ARIES MOON

I indulged in a great luxury last night. I bought expensive books.

I rarely feel rich enough to buy anything but paperbacks, and only one or two at at time at that. Frequently, I hesitate to buy books at all although they're my chief form of entertainment. It's a weird little recursive loop that works on my inclination to deny myself what I really, truly want. I realize this is getting into total heaviosity but it's true: I often delay gratification of desires when I can't justify fulfilling them for reasons other than pure self-interest. There's a long history of coping mechanisms and self-induced sacrifice there, but I won't go into that. I've gotten better over the years. Also, being frugal is certainly a useful habit. I have my phases of utter abandonment where money flows like water through my hands, but as soon as I think I might be poor again I just clamp down. For the last eight months I've been worried about being poor again. Consequently, I haven't bought many books this year.

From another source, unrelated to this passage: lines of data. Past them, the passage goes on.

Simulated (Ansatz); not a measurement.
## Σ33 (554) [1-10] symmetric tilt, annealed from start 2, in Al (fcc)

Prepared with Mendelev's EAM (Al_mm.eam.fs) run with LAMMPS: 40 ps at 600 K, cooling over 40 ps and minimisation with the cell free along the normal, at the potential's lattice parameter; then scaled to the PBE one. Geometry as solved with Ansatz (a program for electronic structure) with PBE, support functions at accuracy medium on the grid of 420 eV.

Last night, though, I had birthday money to squander. I loved it. No guilt, no justification, just pure indulgence. A new Sparkle Hayter hardcover? I'll take it. A History of Private Life, 1500-1800? Got to have it. I wandered around looking for all the books I'd promised myself I'd buy eventually. Of course, quite a few of those are no longer on the shelf, bookstores being what they are these days. Hesitate for more than two months and the darned things are remaindered. Fortunately, there was a whole stack of Jane Smiley paperbacks in the Fiction section, and quite a few covetable hardcovers in the World History section.

Is there anything nicer than running loose through a bookstore with money in your pocket and permission to buy anything you want? If there is, I can't think of it right now.